I have complete confidence in the Bible's power to make believers out of unbelievers. I have absolutely no confidence in my ability to make believers out of them.


Meditation for the week of August 12, 2012

Do We Really Love our Neighbors?


And while they went to buy, the bridegroom came, and those who were ready went in with him to the wedding; and the door was shut. "Afterward the other virgins came also, saying, 'Lord, Lord, open to us!' But he answered and said, 'Assuredly, I say to you, I do not know you.' (Matthew 25:10-12)


Ever since Rob Bell published his book called Love Wins, it has caused me to think a lot about eternal conscious punishment for those who reject Christ. If I understand his message properly, love wins and eternal conscious punishment does not end up being eternal. Unfortunately, this is not what the Bible teaches.

The Bible says quite a lot about God's wrath and God's Judgment of unbelievers. The reality is that God gets very angry with those who reject His Son and His sacrifice for our sins.

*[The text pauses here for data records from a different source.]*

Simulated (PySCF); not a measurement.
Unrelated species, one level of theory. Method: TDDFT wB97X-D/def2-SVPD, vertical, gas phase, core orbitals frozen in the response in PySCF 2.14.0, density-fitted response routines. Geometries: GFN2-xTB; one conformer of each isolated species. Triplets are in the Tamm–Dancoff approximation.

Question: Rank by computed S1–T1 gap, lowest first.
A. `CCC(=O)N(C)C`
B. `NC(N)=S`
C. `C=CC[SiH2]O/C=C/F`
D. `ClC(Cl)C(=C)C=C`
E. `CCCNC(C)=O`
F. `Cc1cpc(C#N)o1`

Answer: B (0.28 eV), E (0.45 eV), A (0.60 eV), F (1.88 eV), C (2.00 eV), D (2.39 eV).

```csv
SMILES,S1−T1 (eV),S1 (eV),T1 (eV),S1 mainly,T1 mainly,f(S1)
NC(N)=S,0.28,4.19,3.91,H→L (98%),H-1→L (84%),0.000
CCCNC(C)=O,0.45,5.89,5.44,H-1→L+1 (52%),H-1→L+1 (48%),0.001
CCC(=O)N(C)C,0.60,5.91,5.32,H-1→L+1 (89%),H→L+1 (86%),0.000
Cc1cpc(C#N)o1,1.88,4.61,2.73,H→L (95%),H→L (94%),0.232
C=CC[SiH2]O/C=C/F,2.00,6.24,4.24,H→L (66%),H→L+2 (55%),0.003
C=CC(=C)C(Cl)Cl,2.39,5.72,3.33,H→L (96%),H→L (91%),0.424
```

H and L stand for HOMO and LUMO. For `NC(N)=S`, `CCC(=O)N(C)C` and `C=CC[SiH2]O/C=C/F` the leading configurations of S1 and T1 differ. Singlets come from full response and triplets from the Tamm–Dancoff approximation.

The Bible speaks of everlasting punishment, of a lake of fire, of a place where there is weeping and gnashing of teeth, of a place called outer darkness, and of a place of torment. I know some are going to say that these can't all be literal because you can't have darkness and fire together. However, fire and darkness existed at the same time on Mount Sinai (Deuteronony 4:11). So while I can't explain the phenomenon scientifically, I am willing to believe those who observed it. I believe that the things said about eternal conscious punishment after death are literal. If they are not, then obviously our minds cannot grasp the real thing. Certainly the real thing would then be worse than the symbols that are used to describe it.

Some people think that a loving God cannot possibly put people in a place of torment forever simply because they did not "believe" or trust in the Lord. I personally understand the logic of this argument. However, my answer to the argument is that God loved the world and He loved His Son. He chose to let His Son take the punishment that we deserved because of our sin. I cannot see how He could honestly love His Son if there were no consequences for not believing in such a great sacrifice. Even if we don't agree with God, God is still God. His way is the way it is going to be!

Those people who are like the five foolish virgins in our passage for today greatly concern me. They look like Christians, they are moral, they say they are "followers of Jesus," but they have never prepared properly for the day when the Lord comes. They are sleeping right along with those who have prepared. Those who have prepared do not seem to recognize the need to warn the foolish virgins that they are not ready. These foolish virgins likely go to churches that talk about the Lord and the moral values of the Lord, but their church doctrines do not clearly teach that salvation is by faith alone in the Lord Jesus. Some add baptism to the formula, some add other sacraments. Nearly all seem to think that if we act like the world thinks Christians should act, then we must be Christians. Many of these churches are trying to make the world more Christian-like without teaching the need for a new birth on the part of the individual.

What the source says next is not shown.